The baseline solver is a Newton-based stacking method in the spirit of Boucekkine (1995), Juillard (1996) and others. Hence, the method is similar to the solver in dynare, but faster and more robust due to the use of automatic differentiation and sparse jacobians. Even perfect-foresight IRFs for large-scale nonlinear models with, e.g., occassionally binding constraints can be computed in less than a second.

The package makes heavy use of automatic differentiation via JAX.

Econpizza can solve nonlinear HANK models. The approach to deal with the distribution is inspired by the Sequence-Space Jacobian method (Auclert et al., 2022, ECMA). Steady state and nonlinear impulse responses (including, e.g., the ELB) can typically be found within a few seconds.
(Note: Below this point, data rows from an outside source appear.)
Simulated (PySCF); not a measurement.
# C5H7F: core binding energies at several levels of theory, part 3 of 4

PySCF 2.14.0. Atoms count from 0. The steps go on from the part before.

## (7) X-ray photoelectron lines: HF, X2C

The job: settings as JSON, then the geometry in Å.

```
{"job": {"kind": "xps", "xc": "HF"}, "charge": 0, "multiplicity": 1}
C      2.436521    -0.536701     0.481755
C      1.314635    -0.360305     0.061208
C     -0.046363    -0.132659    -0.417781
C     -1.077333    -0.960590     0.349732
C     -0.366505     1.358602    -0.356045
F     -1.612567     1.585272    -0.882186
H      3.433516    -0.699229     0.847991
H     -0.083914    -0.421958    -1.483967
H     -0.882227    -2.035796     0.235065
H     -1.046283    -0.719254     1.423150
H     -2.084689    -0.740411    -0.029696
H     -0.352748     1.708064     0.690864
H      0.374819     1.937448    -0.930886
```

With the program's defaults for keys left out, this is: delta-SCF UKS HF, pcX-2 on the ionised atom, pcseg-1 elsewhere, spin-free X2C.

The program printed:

There is a model parser to allow for the simple and generic specification of models (with or without heterogeneity).

Documentation

The documentation and a tutorial can be found here.

Installation

Installing the repository version from PyPi is as simple as:

pip install econpizza

Alternatively, the most recent version from GitHub with some experimental features can be installed via

pip install git+https://github.com/gboehl/grgrlib
pip install git+https://github.com/gboehl/econpizza

Note that the latter requires git to be installed.

Installation on Windows

Econpizza needs JAX to be installed. This is not a problem for MacOS and Linux, but the time for JAX to fully support Windows has not yet come. Fortunately, there is help out there (see this link for the somewhat cryptic original reference). To install JAX, run

pip install "jax[cpu]===0.3.14" -f https://whls.blob.core.windows.net/unstable/index.html --use-deprecated legacy-resolver

prior to installing Econpizza. Econpizza then runs just fine (proof).

References

econpizza is developed by Gregor Boehl to simulate nonlinear perfect foresight models. Please cite it with

@Misc{boehl2022pizza,
title         = {Econpizza: solving nonlinear heterogeneous agents models using machine learning techniques},
author        = {Boehl, Gregor},
howpublished  = {\url{https://econpizza.readthedocs.io/_/downloads/en/latest/pdf/}},
year = {2022}
}

For the Boehl-Hommes method: Boehl and Hommes (2021). Rational vs. Irrational Beliefs in a Complex World. IMFS Working papers

@techreport{boehl2021rational,
title         = {Rational vs. Irrational Beliefs in a Complex World},
author        = {Boehl, Gregor and Hommes, Cars},
year          = 2021,
institution   = {IMFS Working Paper Series}
}

I appreciate citations for econpizza because it helps me to find out how people have been using the package and it motivates further work.